The Shanghai Tower may be the world’s second tallest building, But when it comes to speed, it’s second to none.
In July, the 2,074 feet-tall skyscraper has installed a ground-breaking Mitsubishi elevator that travels at an incredible 20.5 meters per second (67 ft/s) — faster than Usain Bolt can run (40 ft/s), but slightly slower than a cheetah (95 ft/s).
Visitors are whisked up to the building’s viewing tower by the lightning fast elevator, from where they have unrivaled views of the Bund.
No elevator in the world is faster.
Close race
The Shanghai Tower is not alone in its need for speed.
In the Southern Chinese city of Guangzhou, home to 8.25 million, Hitachi this summer unveiled its fastest elevator in Guangzhou’s tallest tower, the CTF, which stands at 1,739 feet tall.
Its lift zooms from floors zero to 95 in an incredible 45 seconds — or 20 meters per second (65 ft/s).
“We wanted it to be fast, but the current speed was not anticipated,” says David Ho, head of design at New World Development, who was involved in the development of the CTF Tower.
“But the ‘fastest’ title will be gone soon,” he predicts.
The CTF Tower isn’t just the tallest skyscraper in Guangzhou — it’s the tallest terracotta building in the world.
“That in itself was a huge technical challenge for us,” Forth Bagley, principal architect at KPF, which designed the building, tells CNN of working with this unique material.
“The client wanted a material that recalled the (historic) ceramics (trade) of the region.”
It’s not only China that is faced with the challenge of getting people through ever-taller towers with increasing efficiency.
Reaching 1km into the sky, the Jeddah Tower in Saudi Arabia will be the world’s tallest building when completed in 2019.
A building so tall, naturally, requires an exceptionally fast elevator.
Finnish maker Kone has risen to the challenge, developing the “ultrarope” elevator, which uses a carbon-fibre cable strong enough to power a lift more than 1km in length — previously, about 500km was the maximum length possible for a lift cable.
One third of the weight of traditional lift ropes, it also makes super speeds a reality.
The ultrarope lift will travel at “over 33 feet per second”, and “reach the highest liveable floor in the world in 52 seconds,” according to Kone.

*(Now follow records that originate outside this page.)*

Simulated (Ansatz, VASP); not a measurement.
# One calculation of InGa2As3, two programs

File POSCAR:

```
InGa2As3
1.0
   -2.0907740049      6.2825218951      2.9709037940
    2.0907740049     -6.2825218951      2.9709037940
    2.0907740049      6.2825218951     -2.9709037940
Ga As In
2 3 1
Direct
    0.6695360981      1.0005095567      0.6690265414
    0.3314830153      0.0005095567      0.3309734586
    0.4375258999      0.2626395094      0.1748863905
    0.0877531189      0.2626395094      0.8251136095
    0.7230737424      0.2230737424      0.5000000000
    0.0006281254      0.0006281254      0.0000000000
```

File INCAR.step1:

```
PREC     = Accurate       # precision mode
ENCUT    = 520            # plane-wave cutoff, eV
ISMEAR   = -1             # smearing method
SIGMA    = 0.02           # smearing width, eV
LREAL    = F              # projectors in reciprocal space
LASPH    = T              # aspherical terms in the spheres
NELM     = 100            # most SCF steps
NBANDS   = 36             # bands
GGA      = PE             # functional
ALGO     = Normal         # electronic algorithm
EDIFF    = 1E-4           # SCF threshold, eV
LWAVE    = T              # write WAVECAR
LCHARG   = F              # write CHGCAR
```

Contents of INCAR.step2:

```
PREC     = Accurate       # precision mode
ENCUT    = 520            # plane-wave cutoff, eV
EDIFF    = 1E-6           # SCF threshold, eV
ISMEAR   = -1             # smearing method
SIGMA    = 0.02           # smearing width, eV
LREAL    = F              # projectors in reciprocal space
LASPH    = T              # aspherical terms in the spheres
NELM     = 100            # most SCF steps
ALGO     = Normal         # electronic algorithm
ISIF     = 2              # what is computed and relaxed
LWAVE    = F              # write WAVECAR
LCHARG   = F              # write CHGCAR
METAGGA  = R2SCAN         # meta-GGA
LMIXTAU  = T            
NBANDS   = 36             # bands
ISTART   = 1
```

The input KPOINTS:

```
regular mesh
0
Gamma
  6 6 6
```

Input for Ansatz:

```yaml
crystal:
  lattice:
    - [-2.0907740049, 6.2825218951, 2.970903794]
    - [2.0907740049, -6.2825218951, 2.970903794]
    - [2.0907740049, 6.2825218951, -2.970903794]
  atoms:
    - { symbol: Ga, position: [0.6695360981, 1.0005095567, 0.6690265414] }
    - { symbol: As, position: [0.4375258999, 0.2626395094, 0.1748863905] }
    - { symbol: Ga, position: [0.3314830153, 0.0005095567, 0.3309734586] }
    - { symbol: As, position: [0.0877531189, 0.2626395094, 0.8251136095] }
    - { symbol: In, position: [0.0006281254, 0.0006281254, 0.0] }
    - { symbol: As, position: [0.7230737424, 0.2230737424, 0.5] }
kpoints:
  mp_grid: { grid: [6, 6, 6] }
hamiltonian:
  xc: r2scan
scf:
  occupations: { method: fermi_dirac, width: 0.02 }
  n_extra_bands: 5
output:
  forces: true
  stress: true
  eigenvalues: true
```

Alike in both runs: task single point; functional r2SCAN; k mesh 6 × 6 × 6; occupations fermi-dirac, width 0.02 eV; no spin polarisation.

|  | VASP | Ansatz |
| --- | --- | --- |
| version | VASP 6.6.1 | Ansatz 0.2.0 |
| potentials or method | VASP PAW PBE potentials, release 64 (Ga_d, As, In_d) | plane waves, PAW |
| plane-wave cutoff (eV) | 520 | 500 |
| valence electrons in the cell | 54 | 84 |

When finally unveiled, it could easily be faster than Hitachi’s creation. However, Albert So, an expert in elevator engineering, believes lift technology can’t get much faster
“I predict the maximum speed of a vertical lift cabin cannot be more than 79 feet per second,” he says. “This is not because we can’t make lifts that go faster than this, but because of the air pressure.”
If a lift traveled faster than this, he says, it wouldn’t give passengers enough time to acclimatize to the air pressure on the top floor.
Engineers would need to pressurize the entire building, like an airplane cabin.
Lifts that move sideways?
Perhaps the most exciting innovation in lift technology is coming from German transport firm Thyssenkrupp.
By using magnetic levitation, or “maglev” technology — which uses magnetic fields rather than elevator cables to propel cabins — the company is proposing elevators that move both vertically and horizontally.
This type of elevator would be slower, at least initially, but it could increase travel efficiency throughout a sprawling building.